That this 11 year old game still manages to effectively disturb despite suffering from several key signs of ageing is a testament to the distorted and deranged vision of Wonderland that American McGee’s Alice presents. A pack-in DLC with Spicy Horse’s Alice: Madness Returns last year, it’s encouraging to find thought and effort afforded to what amounts to an EA “Project $10” purchase incentive. When annexing multiplayer modes or single player content is the precedent, I welcome the fact that Alice: Madness Returns remains entirely intact whether the disc is new or used, bought or rented. While it’s wholly possible to ignore the presence of Alice’s prior adventure into Wonderland, I was glad to have the chance to play it before embarking upon the most recent chapter. 

PC versions often have the upper hand in the battle against the the ever-marching passage of time. Psychonauts and Beyond Good & Evil, for instance, still look incredible on PC due to the inclusion of higher resolution textures than were used for the original console versions. In the case of BG&E, the PC version was used as the basis for last year’s HD re-release. That’s also the case here, and the results are surprisingly good. You’re not going to mistake the game for its successor, but nonetheless there’s a sharp, vivid look to the environments.
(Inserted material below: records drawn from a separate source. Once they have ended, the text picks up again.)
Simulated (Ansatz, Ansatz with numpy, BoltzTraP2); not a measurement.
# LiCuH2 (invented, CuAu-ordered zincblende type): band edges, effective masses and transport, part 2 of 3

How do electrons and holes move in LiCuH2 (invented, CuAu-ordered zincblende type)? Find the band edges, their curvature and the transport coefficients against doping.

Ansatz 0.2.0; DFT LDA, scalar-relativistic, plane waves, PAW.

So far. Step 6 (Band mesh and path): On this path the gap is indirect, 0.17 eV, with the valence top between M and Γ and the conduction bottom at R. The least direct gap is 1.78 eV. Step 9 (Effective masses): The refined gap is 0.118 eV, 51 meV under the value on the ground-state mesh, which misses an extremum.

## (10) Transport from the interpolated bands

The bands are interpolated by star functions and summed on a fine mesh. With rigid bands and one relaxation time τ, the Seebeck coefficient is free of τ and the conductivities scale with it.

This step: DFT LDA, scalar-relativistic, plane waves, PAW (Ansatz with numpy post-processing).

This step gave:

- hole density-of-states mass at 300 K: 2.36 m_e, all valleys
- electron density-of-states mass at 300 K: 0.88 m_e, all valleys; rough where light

The telltale flat textures, blocky geometry and pointless dead ends of games circa 2000 are a surefire indication that what you’re seeing on screen is comfortably more than a decade old. Lambasting the graphical prowess of this game in particular, however, is the sort of over-critical navel-gazing that should be left to one side. For all those extra pixels that modern games provide, Alice proves that she has the smarts to know that its art design – rather than Liquid Light™ or any other pseudo-scientific insult – that’s the key to age-defying good looks. There’s a vibrancy to the distinct areas that Alice traverses throughout the five chapters – from the recognisable hedge maze to unnerving flesh-clad walls and the wonderful chess battlefield.

It didn’t take more than an hour into the game’s seven hour length before graphics became a minor concern, dwarfed by the world and the story being told through it. We join Alice some ten years after her second adventure in Wonderland (told inthe 1871 story Through The Looking Glass) and Alice’s situation has become dire. Institutionalised for the past decade and suffering from the guilt of losing her family to a tragic accident, Alice has become catatonic and cut herself off from the world around her. In order to regain her sanity, Alice has to battle through the now hostile and dying Wonderland to confront the Red Queen.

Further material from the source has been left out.